In contrast, there is logistic regression (see the right part of Figure 1) which is the standard approach for data with target variables that model probabilities. We can see how much better logistic regression fits the data, with the CTR always between 0 and 1 as it necessarily must be. Instead of the squared distance to the data points, logistic regression maximizes the likelihood function of the corresponding Bernoulli process, , where p(Xn) is the predicted CTR for an impression with features Xn , typically modeled with a logistic sigmoid, where the weight parameter w is learned from the training data. These equations might look cryptic if you don’t have a technical background, but the illustration of the comparison to linear regression in Figure 1 should be tangible for everyone.
Of course, logistic regression can be used not only with one, but with any number of features X. Moreover, the linear model w · Xn in the exponent of the logistic sigmoid modeling the CTR p(Xn) can be replaced by any arbitrary more complex function, e. g., an artificial neural network. In a Deep Learning context, people usually talk about Binary Cross-Entropy Loss, referring to exactly the topic discussed above. In fact, the most popular modern CTR prediction models are Deep Learning models trained on binary cross-entropy.
Data and available features
Technically, one needs to distinguish between sparse and dense features. Dense features are numerical properties such as the number of characters in the title or the size of the image of a teaser. Sparse features are categorical labels, such as the weekday or publisher_id of an impression. They are called sparse because they are encoded with a sparse list of 0s and a single 1 labeling the category. For example, “weekday” would be a list with 7 entries where a “Thursday” is encoded as because it is the 4th day of the week. For several reasons, sparse features are cumbersome to work with. An obvious reason is that they cannot transfer similarities between similar categories. In the sparse weekday encoding, a Thursday is not more similar to a Wednesday than it is to a Sunday1. Moreover, every category of a feature leads to a new element in the feature vector, which is why the dimension of the feature vector X can quickly blow up to very large sizes.
Nonetheless, sparse features are ubiquitous in CTR prediction. We label advertisers with advertiser_ids, publishers with publisher_ids, publishers label their pages with channel_ids, placement_ids, and so on. Naively, even content may be sparsely encoded with title_ids, image_ids, etc. This typically leads to large, sparse feature vectors, a larger number of model parameters (beware of overfitting!), and the corresponding computational intricacies. Moreover, no information is transferred between similar samples like, e. g., two sparsely encoded teaser titles that only differ in a single word or a few characters.

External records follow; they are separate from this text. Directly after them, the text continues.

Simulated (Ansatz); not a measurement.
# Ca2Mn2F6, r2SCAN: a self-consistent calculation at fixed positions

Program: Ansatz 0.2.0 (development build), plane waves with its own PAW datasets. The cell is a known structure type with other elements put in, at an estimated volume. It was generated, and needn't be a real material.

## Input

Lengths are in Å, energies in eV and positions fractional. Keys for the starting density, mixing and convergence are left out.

A remedy for this problem, at least for text features like teaser title, body text, or even a category label for campaigns, is to use pre-trained text embedding systems like FastText, Universal Sentence Encoder, or BERT, which is currently revolutionizing natural language processing and probably worth another blog article. Essentially, these systems can transfer sparse features into dense ones, taking semantic similarities into account. However, many features like, e. g., advertiser_id or placement_id cannot be embedded by pre-trained models. It is therefore a major concern of today’s research on the topic, especially in the context of feature interaction, i. e., the interplay of title with image, content with weekday and so on.
Current research activities
Of course, Deep Learning found its way also into click-through rate prediction research. Deep Learning models can have millions of trainable parameters, which is the reason why they are so amazingly flexible. On the other hand, the more parameters, the more data and time is typically needed for model training. The research focus is therefore to create structured models, with the same expressivity but more compact model sizes. The central point is to model feature interactions without blowing up model complexity too much. For instance, finding out that a campaign on diapers may work particularly well on “eltern.de” would naively require the outer product between all campaigns and all placements. For example, with 1000 campaigns and 500 placements in the data, this means 500 · 1000 = 500.000 additional features for campaign-placement interaction alone. Model architectures to alleviate this issue are given by, e. g., Alibaba’s Deep Interest Networks, Google’s Wide & Deep (see Figure 2) or Microsoft’s DeepCross Networks.
Another important research direction is given by Bayesian/probabilistic models yielding probability distributions as predictions, a.k.a. “enabling your model to say ‘I don’t know’”. Having uncertainty measures on predictions is essential to drive content exploration: To learn most efficiently, we need to display impressions from time to time of which we just don’t know if they will work well or not. This is difficult to achieve with complex Deep Learning models, precisely because of their large number of parameters. As a result, this direction has been somewhat out of the limelight with the advent of Deep Learning. Work on this can be found in, e. g., Microsoft’s Web-Scale Bayesian CTR Prediction or the classic paper Simple and Scalable Response Prediction for Display Advertising developed at YahooLabs.
In this article, we learned that click-through rate prediction models are trained by maximizing the likelihood function, which is, loosely speaking, the probability of observing the clicks & views given the prediction model. We have seen that this objective can be combined with a large class of machine learning models, such as artificial neural networks. The data typically consist of dense features (e. g., number of characters in the title) and a large set of sparse features (e. g., advertiser_id, medium_id, etc.). Sparse features introduce some difficulties, especially in modeling feature interaction, which is currently the most vivid research direction.
Finally, a good CTR prediction model is the key component for optimizing campaigns across our publisher network: the more accurately we can predict the CTR, the more precise the targeting will be to the most susceptible audience.
1 Of course, one could find a dense encoding by labeling the weekdays, e. g., with numbers from 0 to 6, at the price of treating a Monday (0) maximally different from a Sunday (6).